Maras in Turkish Cyprus awaiting real owners: Erdogan
Turkish president says immovable properties commission in abandoned city can pay Greek Cypriot applicants
The long-abandoned city of Maras in the Turkish Republic of Northern Cyprus (TRNC) is "waiting for the day when it will meet its real owners," Turkey's president said on Sunday.
Underlining that the "real owners" of Maras are clear, Recep Tayyip Erdogan announced in a speech during a visit to the city that with a commission on immovable properties within its boundaries to come into action, property owners applying from the Greek Cypriot administration could also receive payment.
"A new process has started with this step, which we took to the Closed Maras region today, as well as the step taken 15 days ago and the works carried out rapidly since then on Closed Maras," said Erdogan.
He went on to say that injustices done to the TRNC were "impossible to digest." "Now, we have to take matters into our own hands."
On the recent partial reopening of the abandoned town of Maras in the Turkish Cypriot city of Gazimagusa, Erdogan had said earlier that this step was meant to eliminate existing grievances, not create new ones.
The abandoned town of Maras in Gazimagusa, also known as Famagusta, partially reopened for public use on Oct. 8.

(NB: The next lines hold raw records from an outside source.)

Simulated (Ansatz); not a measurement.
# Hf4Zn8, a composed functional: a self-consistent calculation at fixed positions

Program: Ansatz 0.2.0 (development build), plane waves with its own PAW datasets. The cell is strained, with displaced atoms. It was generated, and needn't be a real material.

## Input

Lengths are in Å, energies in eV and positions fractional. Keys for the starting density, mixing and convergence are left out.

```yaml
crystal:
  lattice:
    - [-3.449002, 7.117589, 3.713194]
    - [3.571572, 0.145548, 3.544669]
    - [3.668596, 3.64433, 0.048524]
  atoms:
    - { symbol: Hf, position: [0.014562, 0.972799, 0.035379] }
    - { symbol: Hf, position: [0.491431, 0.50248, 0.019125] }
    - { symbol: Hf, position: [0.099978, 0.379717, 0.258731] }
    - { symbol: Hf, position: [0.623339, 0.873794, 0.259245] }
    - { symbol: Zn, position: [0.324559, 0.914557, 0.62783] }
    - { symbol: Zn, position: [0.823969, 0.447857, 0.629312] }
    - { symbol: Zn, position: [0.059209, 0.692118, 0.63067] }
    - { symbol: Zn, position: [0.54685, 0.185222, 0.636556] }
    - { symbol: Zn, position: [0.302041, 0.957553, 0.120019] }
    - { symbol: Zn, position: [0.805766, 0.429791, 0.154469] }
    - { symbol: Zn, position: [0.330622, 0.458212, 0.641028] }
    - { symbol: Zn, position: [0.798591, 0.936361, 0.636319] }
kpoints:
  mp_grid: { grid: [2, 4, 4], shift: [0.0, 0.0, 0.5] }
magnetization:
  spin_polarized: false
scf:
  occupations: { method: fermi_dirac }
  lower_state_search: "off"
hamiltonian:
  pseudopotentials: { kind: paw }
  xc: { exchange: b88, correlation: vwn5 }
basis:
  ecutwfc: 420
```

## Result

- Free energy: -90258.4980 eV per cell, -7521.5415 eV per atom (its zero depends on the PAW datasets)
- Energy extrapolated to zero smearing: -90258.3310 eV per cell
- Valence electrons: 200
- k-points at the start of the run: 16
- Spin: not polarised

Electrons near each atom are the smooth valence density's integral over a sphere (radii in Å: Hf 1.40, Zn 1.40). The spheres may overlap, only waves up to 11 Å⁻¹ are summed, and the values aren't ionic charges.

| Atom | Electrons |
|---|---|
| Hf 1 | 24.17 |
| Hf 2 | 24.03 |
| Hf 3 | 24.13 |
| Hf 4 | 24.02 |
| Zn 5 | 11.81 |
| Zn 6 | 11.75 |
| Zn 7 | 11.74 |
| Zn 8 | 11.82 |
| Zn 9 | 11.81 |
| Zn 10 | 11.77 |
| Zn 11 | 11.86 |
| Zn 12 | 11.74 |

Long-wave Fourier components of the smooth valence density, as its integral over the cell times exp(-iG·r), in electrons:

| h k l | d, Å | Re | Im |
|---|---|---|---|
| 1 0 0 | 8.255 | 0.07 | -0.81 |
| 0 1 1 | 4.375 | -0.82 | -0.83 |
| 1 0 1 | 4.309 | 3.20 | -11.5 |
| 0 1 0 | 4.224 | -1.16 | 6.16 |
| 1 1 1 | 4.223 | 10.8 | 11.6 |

Maras had so far been a ghost town to which entry was forbidden, except for Turkish army personnel stationed in the TRNC.
Cyprus has been divided into the TRNC in the north, and Greek Cypriot administration in the south, since a 1974 military coup aiming to annex Cyprus to Greece.
Turkey's military intervention as a guarantor power in 1974 put an end to years of persecution and violence against Turkish Cypriots by ultra-nationalist Greek Cypriots.